FIG. 8 is a block schematic diagram of an alternate preferred embodiment of the present invention for a security system 800. System 800 includes a first type of monitored area 805 (e.g., a warehouse or other storage facility where forklift trucks operate) and a plurality of second type of monitored areas 810 (e.g., the cargo areas of transportation systems like trucks, railcars, and shipping containers as well as other auxiliary storage rooms). System 800 includes an RFID subsystem 815 for monitoring monitored areas 805 and 810. One or more RFID transceiver/detector systems are used sufficient to monitor all the areas. Additionally in the preferred embodiment, RFID subsystem includes a query system for locating specific RFID tokens within the monitored areas as well as a recording system for creating a history of time-stamped RFID token entries and RFID token exits and other transactions within the monitored areas.

Distributed throughout the preferred embodiment of system 800 are indicators 820. For ease of understanding, these are shown associated with each of a plurality of passageways from first monitored area 805 to each of second monitored areas 810. These indicators 820 may be visual signals (e.g., a type of traffic light having green (safe), yellow (caution), and red (stop) lights), audible (e.g., horns/sirens/whistles), combinations, or other indication. Indicators 820 may also be distributed within first monitored area 805 for providing an indication within monitored subzones of first area 805.

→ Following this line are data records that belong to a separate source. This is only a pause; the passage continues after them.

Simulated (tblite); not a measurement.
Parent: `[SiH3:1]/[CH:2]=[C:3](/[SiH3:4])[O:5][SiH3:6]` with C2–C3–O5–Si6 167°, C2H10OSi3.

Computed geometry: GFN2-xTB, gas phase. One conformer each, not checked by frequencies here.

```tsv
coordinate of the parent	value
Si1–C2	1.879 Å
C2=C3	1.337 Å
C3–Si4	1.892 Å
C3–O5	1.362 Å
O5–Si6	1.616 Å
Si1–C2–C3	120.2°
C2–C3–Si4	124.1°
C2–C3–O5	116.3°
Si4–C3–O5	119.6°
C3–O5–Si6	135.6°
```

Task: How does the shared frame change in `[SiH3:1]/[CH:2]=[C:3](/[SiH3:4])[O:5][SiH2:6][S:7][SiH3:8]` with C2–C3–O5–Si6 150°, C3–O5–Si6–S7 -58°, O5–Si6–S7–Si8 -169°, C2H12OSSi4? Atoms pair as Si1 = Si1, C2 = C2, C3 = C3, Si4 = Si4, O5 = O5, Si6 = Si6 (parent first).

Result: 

One or more forklift trucks 825 or other vehicle operate with the monitored areas. Other vehicles that could pose a security/safety risk may also operate within the monitored areas and would all be included within the class of vehicles identified by truck 825. In some implementations, each truck 825 is provided with a safety system 830. In some instances, safety system 830 is an indicator similar to indicator 820 to provide the operator with an indication of the status of the various areas/sub-zones they approach or are currently in. In other instances, in addition to or in lieu of, safety system 830 includes an interlock system for disabling/preventing truck 825 from entering within certain monitored areas/subzones under various conditions.

One or more people 835 may enter into the various areas. To reduce a risk of injury to these people 835, an operator of system 800 provides each person 835 with an RFID token. In the preferred embodiment, RFID token includes a hardhat with a first unique RFID tag 840 and a safety vest with a second unique RFID tag 845. The operator of system 800 associates tag 840 and tag 845 with a specific person 835. RFID subsystem 815 detects the tags, ensures that they match and form a token, and determines which monitored area person 835 occupies at any given time. RFID subsystem activates one or more of indicators 820 and 830 as appropriate based upon the location of person 835.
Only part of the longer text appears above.